Adam, thank you for your time and questions.

On Wed, Aug 6, 2014 at 12:04 PM, Adam Thompson <athom...@athompso.net> wrote:

> You've made two contradictory statements here:
> 1) you want to know how to *change* a WAN interface, but
> 2) "We're moving it over from another firewall..."

I've got two firewalls, F1 and F2, facing the public internet, each
hosting different public subnets, N1 and N2. There are computers
behind them which are dual homed - connected to both firewalls. I want
to make F2 host both N1 and N2, decommissioning F1. Then I'll
decommission N2. Since I want to decommission N2, I thought I should
make the WAN interface of F2 configured for N1.

> Why do you need to do things one step at a time?  Again, that contradicts
> #2, above.

I want to configure 87.54.0.34 (N1) on F2 before having the IP
addresses moved from F1, because of the acceptable downtime of...

> Also, how much downtime is acceptable?

about 60 seconds. Hopefully my following answers will clarify how I
think this can be done.

> You also mention VRRP - pfSense doesn't do VRRP, it does CARP.  Is the VRRP
> from the old firewall?

It may be the uplink switches are making these VRRP advertisements. I
realize I do not understand perfectly how the protocol is implemented,
and assumed there was a relationship with CARP, though it's clear
enough now that they are different tech solving similar problems. I
suppose I need to read up on VRRP to understand why my F2 WAN address
(50.31.0.14) is the SRC address of these advertisements.
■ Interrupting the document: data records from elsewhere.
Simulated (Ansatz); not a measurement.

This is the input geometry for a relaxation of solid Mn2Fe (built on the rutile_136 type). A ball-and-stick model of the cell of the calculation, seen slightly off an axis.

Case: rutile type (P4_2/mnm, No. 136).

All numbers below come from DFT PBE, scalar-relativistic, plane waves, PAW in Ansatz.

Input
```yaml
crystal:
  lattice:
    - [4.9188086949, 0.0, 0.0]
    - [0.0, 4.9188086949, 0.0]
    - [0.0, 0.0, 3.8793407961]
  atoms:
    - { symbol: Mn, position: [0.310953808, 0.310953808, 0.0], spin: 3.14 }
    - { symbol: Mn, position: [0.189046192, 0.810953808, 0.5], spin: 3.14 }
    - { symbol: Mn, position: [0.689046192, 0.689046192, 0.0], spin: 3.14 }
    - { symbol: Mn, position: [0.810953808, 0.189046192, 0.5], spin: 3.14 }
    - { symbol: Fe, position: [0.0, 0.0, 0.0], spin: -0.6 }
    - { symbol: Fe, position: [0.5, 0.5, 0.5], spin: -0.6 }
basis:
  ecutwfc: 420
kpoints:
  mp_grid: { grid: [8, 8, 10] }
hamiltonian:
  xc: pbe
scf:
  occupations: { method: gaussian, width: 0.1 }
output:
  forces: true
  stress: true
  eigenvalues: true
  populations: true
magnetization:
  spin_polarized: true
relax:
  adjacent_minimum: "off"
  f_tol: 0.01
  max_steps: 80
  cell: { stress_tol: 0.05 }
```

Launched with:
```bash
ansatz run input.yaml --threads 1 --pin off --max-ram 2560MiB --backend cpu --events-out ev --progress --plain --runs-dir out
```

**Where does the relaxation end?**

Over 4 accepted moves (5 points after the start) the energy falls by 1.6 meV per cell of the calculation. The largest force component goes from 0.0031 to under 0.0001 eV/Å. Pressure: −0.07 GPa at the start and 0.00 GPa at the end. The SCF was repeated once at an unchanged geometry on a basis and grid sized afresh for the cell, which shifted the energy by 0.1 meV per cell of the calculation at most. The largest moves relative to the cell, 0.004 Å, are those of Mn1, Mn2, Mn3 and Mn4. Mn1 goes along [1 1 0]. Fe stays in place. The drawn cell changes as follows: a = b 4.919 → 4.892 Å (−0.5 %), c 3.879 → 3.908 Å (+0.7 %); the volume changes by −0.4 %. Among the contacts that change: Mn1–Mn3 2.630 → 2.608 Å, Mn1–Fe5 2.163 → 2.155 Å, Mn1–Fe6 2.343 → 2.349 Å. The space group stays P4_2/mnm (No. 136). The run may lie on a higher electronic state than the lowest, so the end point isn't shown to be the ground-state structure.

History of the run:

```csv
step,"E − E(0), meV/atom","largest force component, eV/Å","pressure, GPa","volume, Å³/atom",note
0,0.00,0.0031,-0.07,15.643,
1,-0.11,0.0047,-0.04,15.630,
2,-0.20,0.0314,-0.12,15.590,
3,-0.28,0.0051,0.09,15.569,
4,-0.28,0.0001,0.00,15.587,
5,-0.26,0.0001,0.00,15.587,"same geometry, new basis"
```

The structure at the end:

> Are you in fact setting up redundant firewalls, or
> are you just using CARP as a convenient way to establish additional IP
> addresses?

Once I have the configuration I want, I will be adding another pfSense
firewall as a sync slave of F2.

> If you're moving to a new firewall, why do you have it connected directly to
> the old WAN at all?

The switches our old VLANs operated on are being replaced. There were
new VLANs created on the new switches, and the computers were made to
be dual homed for a time so I could work through getting all the
services running over the new switch VLANs/subnets. F2 is the firewall
of the new switch VLANs/subnets. Now that the computers behind the
firewalls are communicating over the new switches through F2, I'm
ready to move the IP addresses of F1 over, as I've mentioned. The ONLY
reason we need the old WAN on F2 at all is because outbound
connections to third parties must come from addresses in the old WAN.
That is happening today because the computers are still routing
Internet-bound connections through F1.

Does this clarify things?

> Right now, it sounds like you're worrying about trivial items (e.g. source
> IP addresses) without having a good big-picture grasp on the process first.
> Who cares what source IP address gateway-monitoring ICMP packets or DNS
> packets come from?

I really don't care at all, except that I thought this information
would be useful to demonstrate that the SRC address is currently the
primary address (source address selection). When the primary address
of the WAN interface becomes an IP address which is not known to the
default gateway of F2, I have no reason to think that packets now
having the N1 address will go anywhere. F2 cannot yet reach the
gateway of N1.

F1 must hold the N1 address until the last moment, since the computers
are still routing Internet-bound connections through F1, and I do not
believe I have the option of having F1 and F2 on the same uplink both
claiming the N1 address.

> I assume anything originating from the firewall will by
> default use the primary interface IP, but I don't know for sure - that stuff
> "Just Works" regardless of which IP address it originates from.

I would assume the same thing, and I even think we can say this is the
case based on the SRC IP address of the aforementioned packets. Again,
if the WAN primary address is one not on the subnet of the default
gateway, I believe it will be dropped; the gateway of N1 is not yet
reachable.

If I am able to put F2 in a position where it's nearly completely
configured to host N1, such that I can have N1 moved to F2, change
outbound NAT on F2 to use the address of N1, use N1 as the default
gateway of F2, and immediately change the routing of the computers
behind the firewall so that they make Internet-bound connections
through F2, I'll be happy. If I have to move N1 to F2 before I can
configure F2 this way, downtime will be longer.

> I'll stop here for now until you've addressed the contradiction.
>
> -Adam

Again, thank you for your time and for asking for clarification!